Mom loves to tell the story of my apple watercolour, which I painted while studying at the Children's Art Museum, at the ripe old age of four. Apparently they wanted the drawing for the permanent collection, because it looked as though it were drawn by an adult. I can not vouch for any of this, as I have no conscious memory of it, but it seems I was not amenable to such a donation, and my mother honored my wishes. Good for her. However, when we left my father behind, she decided to leave the painting with him, because she "didn't want to leave him with nothing." Again, a noble gesture, but ultimately tantamount to putting it curbside for Thursday morning pick-up. It's sad to me that I will never see it.

There were old records (45s from her youth, mostly), porcelain dolls, and even her vintage clothing that I would love to have. Mostly what was painful was being pushed to decide what I would throw away, when I wanted to turn loose of nothing. It was a task that became more and more difficult for my mother, as I became increasingly obstinate.

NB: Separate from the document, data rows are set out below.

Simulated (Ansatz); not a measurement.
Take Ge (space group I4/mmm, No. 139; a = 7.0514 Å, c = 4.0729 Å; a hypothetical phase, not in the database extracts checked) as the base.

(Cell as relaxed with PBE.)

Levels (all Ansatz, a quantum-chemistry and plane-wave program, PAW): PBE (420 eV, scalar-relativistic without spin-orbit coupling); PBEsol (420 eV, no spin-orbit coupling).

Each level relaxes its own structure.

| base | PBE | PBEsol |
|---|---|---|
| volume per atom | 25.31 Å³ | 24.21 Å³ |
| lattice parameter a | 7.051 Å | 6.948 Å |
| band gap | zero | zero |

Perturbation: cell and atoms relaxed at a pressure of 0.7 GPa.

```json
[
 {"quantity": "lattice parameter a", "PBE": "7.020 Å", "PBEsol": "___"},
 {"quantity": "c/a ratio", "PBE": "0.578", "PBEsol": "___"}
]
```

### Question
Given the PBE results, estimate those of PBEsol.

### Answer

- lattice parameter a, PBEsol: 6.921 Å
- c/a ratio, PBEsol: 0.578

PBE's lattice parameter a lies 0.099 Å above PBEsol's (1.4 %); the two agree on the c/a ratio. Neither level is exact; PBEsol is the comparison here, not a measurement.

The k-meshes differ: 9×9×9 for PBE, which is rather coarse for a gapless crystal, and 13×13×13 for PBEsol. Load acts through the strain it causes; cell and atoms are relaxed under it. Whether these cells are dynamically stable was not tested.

I know that from a Feng Shui standpoint, my mother was quite in the right - clearing out the clutter of your life prevents stagnation, and allows for new energy. Out with the bad air... The trouble was, I was being asked to give up so much so often - the real important stuff. Life demanded sacrifices of home, father, school, old friends, a dog, and even three siblings who I barely saw again. So I'm sure I clamped my little fists as tightly as I could around any artifacts of our former lives, especially the one we had when we were a family. It's a materialism born of trauma. To this day I will save a scrap of paper if it is some marker of memory. I am nostalgic. I am sentimental. I can't always let go of it. How much more could I be asked to give up? The answer to that seems to be, life will strip you clean. Is that why it's next to Godliness? If so, I've probably failed to absorb the lesson.

Then there are the things they make you release, things non-material, things you have to turn loose because they get you caught in a bind. You get squeezed so tightly that your very ability to breathe requires it. So in a way, it's your own fault.

When I was five I began studying piano with a well-known instructor - a woman who had graced the New York classical music world in the 60s. She was a comtemporary and friend of Eileen Farrell's; she was chair of the state music teachers association; there are scholarships in her name at the state university; she has students who have won international competitions and wound up at prominent music conservatories. After five years of continual success pushing me through city and state competitions, as well as testing for some sort of musical certification (the name eludes me), I was ready to become one of her proteges.

She told my mother I had "Bach hands," which meant something like my reach was greater than an octave; my fingers, like every limb on my body, were long. She said I could read and assimilate music faster than just about any other student she'd had. She wanted to turn me into a concert pianist, which meant a far more rigorous course of study. If I wouldn't commit, then she wouldn't teach me at all.

I knew there was a reason she dressed up as a witch every single Halloween. Perched in the post and beam structure over the front door, she would shriek like a Fury once the kiddies had rung the doorbell. It terrified them every time; Hell was looming. Of course, my daylight experience of her, though somewhat cold, certainly rigorous, and always tainted by the unhealth of age-worn enamel and coffee breath, was not entirely unpleasant. She did praise me when I succeeded, I liked playing the duets, and sometimes she let me play her antique harpsichord.

But consider the implications of a teacher giving a child this sort of ultimatum: if you won't devote the bulk of your life to what I'm teaching you, you can't have it at all. So, though ninety percent of my life I was demure and compliant, I did what I always do when someone really gets to a childhood quality my mother would describe as an unmoveable core: I said 'no.'

This was an act of self-preservation, there's no question about it. But it's a real shame, because it cut me off from something I was good at, and something I could really have enjoyed. It also severed the development of a part of myself - I dream musically from time to time. Music I've never heard before. Usually there is only melody, but somtimes it's lyrical. (Once and only once, I dreamed what seemed a complete Musical. Show tunes, sheesh.) Sometimes I get little bits during my waking life, but it's the nighttime when the melodies are more resolved. And harder to pull over into the day. Ephemera wants to dissolve like wet crepe paper when you hold on to it. So maybe it's not really there at all, like my bygone piano skills.

2 comments:

Citizen H said...

Perhaps the music you hear is similar to eyesight at night-- you notince everything on the periphery, but once you stare directly at something it disappears.

kissyface said...

interesting...
sometimes i really can carry it over to day. and the stuff i get during the day, even though i can work it out some in my head, is soon lost because i have no good way to record it. if i stop humming it to myself, i don't seem to be able to remember the tune for long.

i can write music down, but i don't have that knowledge of pitch that corresponds to the written note (outside of middle c, which i can sing for you). if i have a piano to work out the melody, i can then write the music, because i know which key is which. i probably mostly need a tape recorder, then get access to a keyboard.

but then, whether it's worth hearing is something else entirely.

congrats on your soon to be free status!